LIKE CHILL, WET LEAVES

I woke around 3:30 a.m.. It is 4:44 a.m. now. I walked last night in the still, muggy atmosphere through the silent, sleeping tin and vinyl dwellings of the faux tropical estate know as Paradise Island in the heart of a most busy and unedifying industrial sprawl. I loved the silence, at least.

A vehicle passes now on the street called Caribbean Way. Where might they be going at this hour?

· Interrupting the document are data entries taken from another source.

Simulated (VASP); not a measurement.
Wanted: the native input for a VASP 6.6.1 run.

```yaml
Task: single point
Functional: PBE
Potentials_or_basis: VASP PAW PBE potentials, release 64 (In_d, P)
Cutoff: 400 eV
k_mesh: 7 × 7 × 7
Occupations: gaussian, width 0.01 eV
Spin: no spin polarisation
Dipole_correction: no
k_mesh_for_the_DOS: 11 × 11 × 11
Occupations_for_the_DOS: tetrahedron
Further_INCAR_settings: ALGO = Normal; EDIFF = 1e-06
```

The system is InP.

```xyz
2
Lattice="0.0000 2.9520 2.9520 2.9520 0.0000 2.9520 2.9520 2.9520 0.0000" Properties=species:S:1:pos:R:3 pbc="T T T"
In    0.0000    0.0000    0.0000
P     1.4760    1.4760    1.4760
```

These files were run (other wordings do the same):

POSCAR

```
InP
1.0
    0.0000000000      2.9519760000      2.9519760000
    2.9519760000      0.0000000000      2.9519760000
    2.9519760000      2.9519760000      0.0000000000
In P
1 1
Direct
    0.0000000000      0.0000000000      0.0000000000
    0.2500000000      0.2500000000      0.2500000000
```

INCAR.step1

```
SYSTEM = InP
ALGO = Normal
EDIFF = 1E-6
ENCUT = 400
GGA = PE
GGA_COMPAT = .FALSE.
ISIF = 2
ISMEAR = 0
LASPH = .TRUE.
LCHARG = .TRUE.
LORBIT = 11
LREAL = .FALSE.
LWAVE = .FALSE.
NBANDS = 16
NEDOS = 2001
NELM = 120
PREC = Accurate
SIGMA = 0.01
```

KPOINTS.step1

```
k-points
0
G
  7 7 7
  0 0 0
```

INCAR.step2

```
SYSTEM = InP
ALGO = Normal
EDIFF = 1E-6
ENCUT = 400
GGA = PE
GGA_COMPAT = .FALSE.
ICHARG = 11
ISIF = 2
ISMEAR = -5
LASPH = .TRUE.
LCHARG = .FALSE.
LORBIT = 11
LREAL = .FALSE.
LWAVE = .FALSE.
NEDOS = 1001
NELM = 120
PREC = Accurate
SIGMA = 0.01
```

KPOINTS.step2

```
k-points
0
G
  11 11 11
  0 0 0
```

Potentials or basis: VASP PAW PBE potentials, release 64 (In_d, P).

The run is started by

Mid-November. Start of another week. Hours into Monday, November 16, 2020. I should have made these notations before midnight, for then it would truly have been exactly mid-November. I shall have a procedure on my teeth tomorrow (meaning Tuesday). Deep gum or deep route cleaning. It’s recommended. The insurance company will pay for it, apparently. They must, for why else would I do it? Why am I thinking of this now? Stupid. I’d just as soon leave my teeth alone. What marks life’s most drab and anxious obligations than trips to the dentist?

But then, I have needed my teeth this year, so I could grind them, or they could be on edge through this unwonted time of the plague.

This awkward, wee hour digression — about teeth, of all things — detracts from what had been a worthy rumination at mid-autumn, if it could be said that there is an autumn in Florida.

Another vehicle passes. I have not seen any red flashing lights on the blinds, so, for once, it is not an ambulance. I guess it is just the hour when some people in this aggregate of tin and vinyl go to work, at least those who still work and do not endure in various states of euphoria or oblivion the long, enervating skulk toward our earthly terminus in this, the month we honor the departed.

This all seems rather cynical and beyond sad. I did not mean it to be such. It lacks — something. Hope! That’s it. And gratitude for life’s coming glory and mystery. Make it a prayer!

It is probably a bit of a despairing screed against the fact that it should still be muggy in mid-November. There are mild days in northern climes — Indian Summer, or those frequent days in a Boston November when it is suddenly mild. I described November 9th, 1960 to be such a day….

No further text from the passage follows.